The general idea is that to solve an initial value problem you get your general solution \(y=c_1y_1+\ldots+c_ny_n\). Then you solve the system of equations

\[\begin{array}{cccccc} c_1y_1(0)&+&\ldots&+&c_ny_n(0)&=&y_0\\ c_1y_1'(0)&+&\ldots&+&c_ny_n'(0)&=&y_0'\\ \vdots&\vdots&\ddots&\vdots&\vdots&\vdots&\vdots\\ c_1y_1^{(n-1)}(0)&+&\ldots&+&c_ny_n^{(n-1)}(0)&=&y_0^{(n-1)}\\ \end{array}\]

In augmented matrix form, this ends up being

\[\left( \begin{array}{ccc|c} y_1(0)&\ldots&y_n(0)&y_0\\ y_1'(0)&\ldots&y_n'(0)&y_0'\\ \vdots&\ddots&\vdots&\vdots\\ y_1(0)^{(n-1)}&\ldots&y_n^{(n-1)}(0)&y_0^{(n-1)}\\ \end{array} \right)\]

Since no matter what the initial conditions are, you do the same row operations to solve for the coefficients, we can put all \(n\) of our initial value problems in \(n\) different columns.

\[\left( \begin{array}{ccc|ccc} y_1(0)&\ldots&y_n(0)&1&\ldots&0\\ y_1'(0)&\ldots&y_n'(0)&0&\ldots&0\\ \vdots&\ddots&\vdots&\vdots&\ddots&\vdots\\ y_1(0)^{(n-1)}&\ldots&y_n^{(n-1)}(0)&0&\ldots&1\\ \end{array} \right)\]

The coefficient matrix is our Wronskian, so if we abbreviate \(W[y_1,\ldots,y_m](0)\) as \(W\), we can rewrite that system simply as

\[\left( \begin{array}{c|c} W&I \end{array} \right)\]

And, well, putting that augmented matrix into reduced row echelon form is just a general method for finding \(W^{-1}\).

\[\left( \begin{array}{c|c} W&I \end{array} \right) \to \left( \begin{array}{c|c} I&W^{-1} \end{array} \right)\]

Thus, the columns of \(W^{-1}\) give you the coefficients for each of the normalized solutions.
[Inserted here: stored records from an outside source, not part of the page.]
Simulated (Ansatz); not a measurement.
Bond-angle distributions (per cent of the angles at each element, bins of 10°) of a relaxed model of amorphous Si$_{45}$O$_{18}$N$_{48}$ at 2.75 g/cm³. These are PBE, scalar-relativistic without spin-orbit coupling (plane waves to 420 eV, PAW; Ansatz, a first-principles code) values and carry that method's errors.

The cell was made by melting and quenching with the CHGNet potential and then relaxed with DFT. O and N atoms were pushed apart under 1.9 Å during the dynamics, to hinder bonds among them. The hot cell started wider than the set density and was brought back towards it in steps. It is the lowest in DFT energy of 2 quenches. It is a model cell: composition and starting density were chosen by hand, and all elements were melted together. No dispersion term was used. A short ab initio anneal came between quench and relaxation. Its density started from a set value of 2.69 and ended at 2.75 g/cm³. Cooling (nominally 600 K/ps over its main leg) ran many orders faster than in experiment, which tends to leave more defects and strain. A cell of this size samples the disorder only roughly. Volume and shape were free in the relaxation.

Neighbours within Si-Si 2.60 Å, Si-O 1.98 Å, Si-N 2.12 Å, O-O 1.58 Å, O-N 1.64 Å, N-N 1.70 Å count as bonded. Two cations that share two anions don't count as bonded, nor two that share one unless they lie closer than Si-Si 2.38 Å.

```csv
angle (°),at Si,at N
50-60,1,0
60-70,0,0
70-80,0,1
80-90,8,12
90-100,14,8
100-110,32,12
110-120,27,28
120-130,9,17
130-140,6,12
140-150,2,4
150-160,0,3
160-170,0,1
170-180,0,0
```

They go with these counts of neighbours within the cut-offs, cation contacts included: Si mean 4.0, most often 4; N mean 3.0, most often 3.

Now, this gets difficult quickly because you have to actually find \(y_j^{(i)}(0)\). Meaning you have to differentiate all \(n\) of your solutions \(n-1\) times. For the second order case, it’s just one derivative, meaning 2 total. For the third order case, however, it’s 6 differentiations. Then it’s 12, 20, etc. And differentiation can be kind of tedious, so it is not ideal.

So even if you do the inversion using Wolfram Alpha, you have to calculate the entries manually.

Solving the one system of first order IVPs

This method requires no differentiating, but it requires finding the eigenvectors of an \(n\times n\) matrix. This is trivial for a computer, and for this reason it is by far the fastest way to compute them that way. This system is very easy to put into Wolfram Alpha, for example.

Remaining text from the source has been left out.